Scalable Vision Workflows

14. Scalable Vision Workflows#

This section covers efficient and scalable vision model training, an effort focused on enabling fast and effective training of deep learning vision models at scale. Built with PyTorch’s Distributed Data-Parallel (DDP) and optimized for SLURM-managed compute environments, this section provides ready-to-use training workflows for commonly used vision architectures like ResNet and AlexNet.

Rather than locking users into a single dataset or model, this project is designed to be flexible and modular. You can easily plug in your own models or datasets, making it an ideal foundation for experimentation, benchmarking, or production-scale training.

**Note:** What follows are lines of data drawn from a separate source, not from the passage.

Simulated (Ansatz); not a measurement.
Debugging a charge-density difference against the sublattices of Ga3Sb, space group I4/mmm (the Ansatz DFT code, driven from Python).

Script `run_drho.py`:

These workflows are tailored for high-performance computing environments like the Kempner AI cluster and emphasize:

  • Native SLURM integration

  • Distributed training best practices

  • Efficient data loading and job scheduling

  • Reproducible configuration setups

14.1. Available Vision Workflows#

Workflow

Model

Dataset

Max Tested GPUs

Tags

imagenet1k_resnet50

ResNet-50

ImageNet-1k

64

A100, DDP

imagenet1k_alexnet

AlexNet

ImageNet-1k

4

A100, DDP

These examples demonstrate scalable and reproducible model training setups that can be extended or customized for your research.

14.2. GitHub Repository#

For full source code, documentation, and additional details, visit the GitHub repository.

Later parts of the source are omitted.